Ford’s new money machine

Whilest reading an article in the Journal Gazette about branding (linked to from the caffeinegoddesses blog I cam across an interesting fact:

„Occasionally, a company pulls it off with little notice. Ford Motor Co. now makes more profit financing the sale of cars than it does on the cars themselves, although few outside of Wall Street know it.“

Amazing, but somehow I get the feeling that this kind of phenomenon might actually happen in quite a few large corporations by now. Business models have changed quite a lot in the last decade…

VW Ad – a happy end

Well, it seems that the whole thing is being settled rather fair. I couldn’t really imagine VW suing these guys, that would have damaged their image more than the spot did…
ad-rag also states that the clip was indeed published through Lee and Dans Website. Surprising, isn’t it??

VW Ad

Wizbang has a reference to the brilliant VW ad that has been around the web for the last couple of days.
Even though VW claims it did not produce this ad and is now even considering legal actions against the creator of this ad, one cannot argue, that the clip is funny and surely helping VW to sell this car (all moral thoughts on car-bombings and terrorism left aside).

The Blog-Inflation II

Adding to my comments below, blogs have had their influence on the news in the past. I can recall a recent case in Germany, where one blog started a media run on a company selling mobile-phone ringtones, condemning their practises of business aimed at teenagers. I am sure similar cases can be found in other countries.But I still think that this kind of publicity is not common for blogs and 98% of all blogs will go unnoticed, passing by like a dark ship in the night.
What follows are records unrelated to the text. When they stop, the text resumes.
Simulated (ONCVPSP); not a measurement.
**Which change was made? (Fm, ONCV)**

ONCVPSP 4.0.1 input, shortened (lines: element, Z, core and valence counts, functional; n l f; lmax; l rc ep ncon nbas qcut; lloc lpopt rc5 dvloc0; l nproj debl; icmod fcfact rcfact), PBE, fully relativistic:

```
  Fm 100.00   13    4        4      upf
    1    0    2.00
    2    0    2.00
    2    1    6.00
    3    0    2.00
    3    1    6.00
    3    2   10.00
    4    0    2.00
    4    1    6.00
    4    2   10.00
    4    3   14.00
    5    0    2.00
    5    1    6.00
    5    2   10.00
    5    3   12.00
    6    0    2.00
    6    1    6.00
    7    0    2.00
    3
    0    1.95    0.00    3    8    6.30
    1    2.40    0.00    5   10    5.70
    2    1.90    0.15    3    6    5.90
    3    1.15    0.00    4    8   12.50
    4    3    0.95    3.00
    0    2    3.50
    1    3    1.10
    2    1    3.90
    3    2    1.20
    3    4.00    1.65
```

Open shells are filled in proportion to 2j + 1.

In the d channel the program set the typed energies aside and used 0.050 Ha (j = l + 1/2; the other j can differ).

The trouble with Blog-Inflation

I am new to this blogworld, even though I know about this phenomenon for quite some time. But now, that I joined this world, I am truly amazed about the amount of blogs out there. Only when you subscribe to blogger, you can get lists of recently updated blogs. And there are so many out there!
Some are very personal diaries, some try to comment on public or other issues and some are just a random chit-chat on nothingness.
Geez, I wonder if it makes sense to put any effort into this. At some point the noise of all blogs out there will be so loud, that none will get heard (or read for that matter) any longer. And then the blog phenomenon will have entered reality: We will still only read and rely on a very few sources. Only some of which may be blogs.
And the rest of these blogs will fade into the grey cloud of the WWW, into which so many personal homepages disappeared since ’94 (and keep disappearing, as search engines continue to move towards „priority-linking“).
Being slightly dissilusioned, I can’t see how this blog-phenomenon has a great future for „John Smith“ in the landscape of the general public media. Media fragmentation will just get worse because of blogs, and to go back to good old Darwin: only the best fitted will survive (the best being those, that somehow manage to attract a large audience and commentary – I will get back later on this, as I don’t yet know, how blogs get a large audience; and if I don’t get back on this, I probably never found out 🙂 ).